5. Simulation Results

In this section, in order to examine the feasibility of the simulation framework, an 18-bus network, as shown in Figure 3, is used in which generation and demand sides portfolios have been allocated G1 to G12 and D1 to D12, respectively. Characteristics of Gencos, Discos, and transmission lines are given in Table A1, Table A2 and Table A3 in Appendix A. The network is divided into three zones specified by red, blue, and green. It is assumed that market participants can implicitly collude with each other in order to improve their utility functions. If G1 colludes with D3, it gains more profit than with the full capacity bidding strategy. G1 can collude with D3 directly or indirectly; in comparison to the direct method, the indirect method is more profitable, implying that G1 tries to collude with D3 using one of the two following methods:

(1): in the first instance, collusion with D1, then collusion with D3;
(2): in the first instance, collusion with D2, then collusion with D3.
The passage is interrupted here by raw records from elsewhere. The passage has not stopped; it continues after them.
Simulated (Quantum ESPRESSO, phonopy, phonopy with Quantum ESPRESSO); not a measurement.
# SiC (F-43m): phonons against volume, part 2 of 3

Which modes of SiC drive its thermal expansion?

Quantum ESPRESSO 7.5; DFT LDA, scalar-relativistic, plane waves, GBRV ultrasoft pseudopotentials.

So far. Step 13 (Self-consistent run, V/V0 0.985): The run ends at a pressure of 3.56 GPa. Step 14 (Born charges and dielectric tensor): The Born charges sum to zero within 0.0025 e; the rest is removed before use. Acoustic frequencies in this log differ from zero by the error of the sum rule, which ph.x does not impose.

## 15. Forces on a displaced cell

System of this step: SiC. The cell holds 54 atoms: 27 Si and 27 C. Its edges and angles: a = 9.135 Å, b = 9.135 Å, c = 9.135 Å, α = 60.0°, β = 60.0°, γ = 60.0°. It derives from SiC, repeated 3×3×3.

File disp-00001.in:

Although collusion with D1 has more profit than collusion with D2, choosing the second method leads to higher aggregated profit than the first. If G1 is myopic, it chooses the first method, while foresight preference leads to choosing the second method.

To achieve tacit collusion, the parameters of the algorithm need to be set. The primary parameter that should be set is the exploration rate (E_r^s). With a low exploration rate close to 0%, the algorithm finds the strategy that has the maximum profit and, therefore, direct collusion with D3 is chosen. In order to attain collusion with D1 or D2, which contain less profit than collusion with D3, the exploration rate should be high. If the exploration rate is high, e.g., 90%, the algorithm chooses actions that lead to less profit than direct collusion. Under these conditions, the γ parameter (the discount factor) specifies that collusion with D1 or D2 is performed. With low amounts of γ close to 0, implying that myopic preference governs G1, the algorithm chooses the action that has more immediate profit, and collusion with D1 is more likely to occur while with discount factor close to 1, implying that foresight preference governs G1, the action with high long-term profit is chosen, and collusion with D2 will be performed.

Consider the case of G1, which wants to maximize its profit by implicit collusion with D3; it can implement this directly or indirectly. As discussed above, direct collusion does not depend on the discount factor, while indirect collusion with different discount factors leads to different results. In order to investigate the performance of G1 under different operational strategies in indirect collusion, two cases are examined:

✓: Case A: myopic preference of G1, which indicates that the discount factor is low (close to 0). In this case, G1 chooses actions that influence only the immediate rewards, not future rewards as well, so it maximizes (6) by separately maximizing each immediate reward.
✓: Case B: foresight preference of G1, which means the discount factor is high (close to 1). With a high discount factor, G1 will propagate its further rewards through the time.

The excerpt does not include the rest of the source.